This is a project outline, and I build on it as I progress.
Product: Streamlined process to create a labeled data set of images and text based on video content on the web, which already has images and spoken words. Create a neural net for images and words.
Are there similar products in the market?
Yes, here are a few that accomplish something similar.
Clarity is open source, and labels objects in an image or video frames. Developed by founders of Clarifai, and uses the Clarifai SDK. Unclear if Clarifai is open source.
Supervisely processes videos and labels.
Benefit: Labeled datasets are needed to train neural nets via supervised learning.

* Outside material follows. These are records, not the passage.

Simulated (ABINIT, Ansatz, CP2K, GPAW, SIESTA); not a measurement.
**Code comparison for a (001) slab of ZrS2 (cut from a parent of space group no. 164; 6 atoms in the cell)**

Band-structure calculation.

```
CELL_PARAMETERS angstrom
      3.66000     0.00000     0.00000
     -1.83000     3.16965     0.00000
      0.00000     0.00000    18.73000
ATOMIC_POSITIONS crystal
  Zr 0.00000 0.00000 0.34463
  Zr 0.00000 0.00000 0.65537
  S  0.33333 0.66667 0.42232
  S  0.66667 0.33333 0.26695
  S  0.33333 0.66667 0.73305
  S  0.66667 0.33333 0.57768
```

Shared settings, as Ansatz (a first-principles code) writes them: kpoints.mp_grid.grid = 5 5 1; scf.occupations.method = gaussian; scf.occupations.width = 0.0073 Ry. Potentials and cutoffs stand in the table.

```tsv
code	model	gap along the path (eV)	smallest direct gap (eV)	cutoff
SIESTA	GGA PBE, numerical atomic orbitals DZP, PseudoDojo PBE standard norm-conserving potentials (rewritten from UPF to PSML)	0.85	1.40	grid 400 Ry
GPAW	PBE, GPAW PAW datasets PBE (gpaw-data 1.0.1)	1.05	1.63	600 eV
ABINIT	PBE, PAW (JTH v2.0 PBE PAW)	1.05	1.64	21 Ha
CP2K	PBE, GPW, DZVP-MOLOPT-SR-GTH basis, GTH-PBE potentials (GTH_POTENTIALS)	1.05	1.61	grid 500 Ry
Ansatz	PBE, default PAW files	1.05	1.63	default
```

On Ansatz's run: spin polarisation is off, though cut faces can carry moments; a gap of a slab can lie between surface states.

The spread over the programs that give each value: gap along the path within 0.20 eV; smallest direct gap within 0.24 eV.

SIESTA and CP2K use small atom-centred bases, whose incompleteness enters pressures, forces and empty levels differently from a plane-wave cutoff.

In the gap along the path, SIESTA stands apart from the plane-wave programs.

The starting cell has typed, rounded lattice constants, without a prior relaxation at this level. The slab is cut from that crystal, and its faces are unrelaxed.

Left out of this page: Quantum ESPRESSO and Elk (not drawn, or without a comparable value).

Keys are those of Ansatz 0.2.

Values related to software development:
Implement existing open source software so that a custom implementation is possible if needed. Keep code clean and easy for open source contribution. This is a nice collection of articles on open-source software architecture.
Points on developing neural net architecture:
For evaluating neural architecture, try the existing successful architectures, such as VGG16, and also evaluate new structures if possible.
The progression of neural net architecture is outlined in review papers. Two main ideas are to increase layers and change the connectivity between layers, meaning some earlier layers connect directly with layers close to the end of a deep net.
Examine the structure and parameters of the neural net using ideas in statistics which are traditionally used to understand systems that have some random behavior, the pseudo-random system here is the neural net architecture.
Use both deep learning, where the neural net architecture is more nebulous to understand, statistical insights where the fundamentals are better understood.
Examine ideas in statistical mechanics for understanding processes that have significant randomness, such as Poisson statistics, population growth in Fisher statistics, Boltzmann statistics, and others.
Compare the meaning of weights in NN and coefficients in expansion in basis sets.
Links to some papers which seek to understand neural net architecture:
https://arxiv.org/pdf/1611.03530.pdf by MIT, Google, and Berkeley
Some decision on a database will be needed. Redis is open source.
Record audio and process. Audacity is a free open source and can record from Youtube videos. YouTube API may be needed to automate some tasks, such as getting links for all the videos in a specific category.
Record video frames.
For speech to text conversion, there are several open source options, Kaldi or DeepSpeech can be tried.
Eliminate articles and extra speech words, keep only key vocabulary.
Label video frames with key words in speech.
Object labeling is also possible with open source software and existing neural nets for image processing and object detection. These include OpenCV, TensorFlow, Keras, Caffe, Google Colab. The aim here is to use more contextual labels, which are provided in the speech of the video, such as the word ‘cutting’ might be associated with a ‘knife’. Another example is some foods get associated with ‘cutting’ and others with ‘shredding’.
Method can be implemented with videos in different topic areas, like travel and National Geographic documentaries, or cooking videos.
1. Open source code that reads in a video and creates a labeled dataset
2. Neural net that takes in an image and gives high probability labels for it, or vice versa, given a set of words, provides an image that matches
Image generation can be based on a generative adversarial network (GAN).
Dream use of product:
Neural net provides stylized images for a story. Example, images for a time travel story. Another example is as a language translator with the difference being it is a word to visual translation. The speaker can keep adding words until a satisfactory image appears, similar to playing Pictionary.
An actual labeled dataset cannot be provided because that would violate copyright laws
Example: Alps, Mountains, 12,000 ft, snow, cold, climbing, challenge
Explore building a pipeline that integrates different open source architectures. When successful, this is very powerful. When not successful, it opens up opportunities for key areas.
A next step is to build a distributed or concurrent transfer learning pipeline, so that once the NN is built, it can become more accurate as more videos are uploaded on the web.
Working through size and computational requirements
Audio file size = bit rate *duration of audio in seconds * number of channels
Where Bit rate = bit depth * sample rate
Typical audio size: 53 MB for 5 minutes
Size depends on .wav vs. mp3. Determine the minimum audio size for preserving speech.
Size of a database that has been successfully used to train neural nets
ImageNet — 14 million images in 20,000 categories
Most videos have 24 frames per second. We can sample at 1 frame per 3 seconds, and then remove the frames that are very similar to each other. By trial and error, we have to decide on how many frames from a video will be selected. For 10 million images, we will then need to process approximately 1 year of video and audio.
Audio Analysis, Statistical tools for time-series data
Characteristics of time-series data (Wang, Smith, Hyndman in Data Mining and Knowledge Discovery)
· Trend — a long-term change in the mean
· Seasonality — large autocorrelation coefficient at the seasonal lag
· Serial correlation